Blank v. Ambs

245 N.W. 525 | Mich. | 1932

Plaintiffs had decree restraining defendants from tearing down a line fence, which the court held established a boundary by acquiescence for more than 15 years. Plaintiff John Blank died after the hearing.

An old rail and wire fence ran between the properties for many years prior to 1909 and had become quite dilapidated. The land west of the fence was owned by James Donnelly for some 20 years, he sold to Ella Anspaugh in 1914, and she to plaintiffs in 1922. Defendants bought the east parcel in 1909. Both parcels along the fence line at times were pasture lands, and on the north end were covered with brush.

The testimony does not show who built the fence nor whether it was recognized as a boundary by the adjoining owners prior to 1909. It merely shows the existence of the fence, that it was a continuation of one farther south, and that there was no dispute of any sort between defendants and Donnelly or the Anspaughs regarding it prior to 1915.

In 1915 the Anspaughs desired to build a new fence as the old one did not hold stock. Mr. Anspaugh, representing his wife, talked with Ambs as follows:

"When I got ready to put this fence up, I said, shall I put up the fence where this old fence is, and he didn't know whether it was just exactly right or not, I presume, so we measured it from the man on the other side of the fence, Joe Green. We went and found the line fence and measured across to where that fell, and it was so near the place, he said, go ahead and put up the fence where the other old fence was, and that is what I did." *591

Mrs. Anspaugh testified that the land was measured at Ambs' request, so both parties would be satisfied. It was measured with a 16 1/2-foot pole from a description of Ambs' land. The Anspaughs built a new fence substantially on the line of the old one, and they and defendants had no subsequent dispute about it nor made reference to it.
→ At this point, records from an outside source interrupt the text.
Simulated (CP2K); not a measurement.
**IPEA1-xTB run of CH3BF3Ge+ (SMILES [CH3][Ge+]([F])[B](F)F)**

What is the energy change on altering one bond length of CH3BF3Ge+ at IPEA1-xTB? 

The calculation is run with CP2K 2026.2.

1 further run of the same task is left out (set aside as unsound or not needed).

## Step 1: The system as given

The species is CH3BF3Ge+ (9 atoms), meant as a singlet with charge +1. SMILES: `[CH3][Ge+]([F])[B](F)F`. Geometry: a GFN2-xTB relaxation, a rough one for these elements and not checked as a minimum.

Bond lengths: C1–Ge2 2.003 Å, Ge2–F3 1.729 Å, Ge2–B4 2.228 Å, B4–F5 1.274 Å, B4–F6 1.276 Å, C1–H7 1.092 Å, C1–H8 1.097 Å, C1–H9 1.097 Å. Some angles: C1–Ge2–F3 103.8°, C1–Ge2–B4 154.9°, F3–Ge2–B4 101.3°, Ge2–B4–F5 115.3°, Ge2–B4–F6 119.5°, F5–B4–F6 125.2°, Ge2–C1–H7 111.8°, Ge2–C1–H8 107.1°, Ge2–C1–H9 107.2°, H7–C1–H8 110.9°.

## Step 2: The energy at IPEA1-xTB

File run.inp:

Blank testified that after he purchased, Ambs told him the fence encroached on Blank's land about nine feet. Blank told Ambs he wanted a survey, but the testimony was not pursued to a definite statement of his purpose, whether he intended to claim the nine feet or not. We need not consider whether this testimony broke a chain of acquiescence.

The north end of the property along the fence is marshy and touches the lake. Defendants sold some lots on the shore, had them surveyed, and found that the fence was not on the line, but that the boundary was 66 feet west of the fence along the lake shore and 52 feet on plaintiffs' south line. They tore down the fence erected by the Anspaughs and another built by plaintiffs in 1928, and threatened to destroy any other that should be erected.

The record presents no showing that any adjoining owner claimed to the other that the fence was on the boundary except that Anspaugh and Ambs so located it after measuring. Anspaugh said it was located as a permanent line fence, while Ambs, who denies that they measured it, said it was agreed the fence could be built on the site of the old one temporarily and until a survey was made. The court accepted Anspaugh's version.

Plaintiff relies on the doctrines, both of acquiescence in a line fence for 15 years and settlement of a doubtful boundary by agreement, as laid down in Hanlon v. Ten Hove, 235 Mich. 227 *592

(46 A.L.R. 788); Renwick v. Noggle, 247 Mich. 150; George v. Daniels,253 Mich. 293; and the earlier cases cited therein.

The cases are readily distinguishable on the facts. At bar, the survey was made from the calls of the deed, without reference to the fence, and the latter was not a monument. There was no doubt or dispute of the boundary, resolved by agreement. There was no showing that prior to 1915 there had been a claim by either adjoining owner, acquiesced in by the other, that the fence was on the boundary. Dupont v. Starring,42 Mich. 492. The lack of such showing, with the condition of the fence, at least balances any inference of acquiescence which might be drawn from its location near the true line.

The fence first took on a definite status in 1915, destroying the continuity of the former condition, when the parties measured from a description of defendants' land and located what they thought was the true boundary. Thereafter they acquiesced in the fence, not as marking an unknown or doubtful boundary agreed upon, but as establishing the true boundary. Where the parties attempt to find the true line and are mutually mistaken, subsequent acquiescence under the mistake of fact does not establish the boundary, at least unless continued for the statutory period. Thoman v. Gross, 148 Mich. 505;Cronin v. Gore, 38 Mich. 381; 9 C. J. p. 240; 4 R. C. L. p. 131; Schraeder Min. Manfg. Co. v. Packer, 129 U.S. 688 (9 Sup. Ct. 385); Schwartzer v. Gebhardt, 157 Mo. 99 (57 S.W. 782); McAfferty v. Conover's Lessee, 7 Ohio St. 99 (70 Am. Dec. 57); Bemis v. Bradley, 126 Me. 462 (139 A. 593,69 A.L.R. 1399); Cummings v. Williams (Tex.Civ.App.), 269 S.W. 845;Huddart v. McGirk, 186 Cal. 386 (199 P. 494); Purtle v. Bell,225 Ill. 523 (80 N.E. 350). *593

The testimony did not show the elements of establishment of a boundary by acquiescence.

The decree must be reversed, and the bill dismissed, with costs.

CLARK, C.J., and McDONALD, POTTER, SHARPE, NORTH, WIEST, and BUTZEL, JJ., concurred.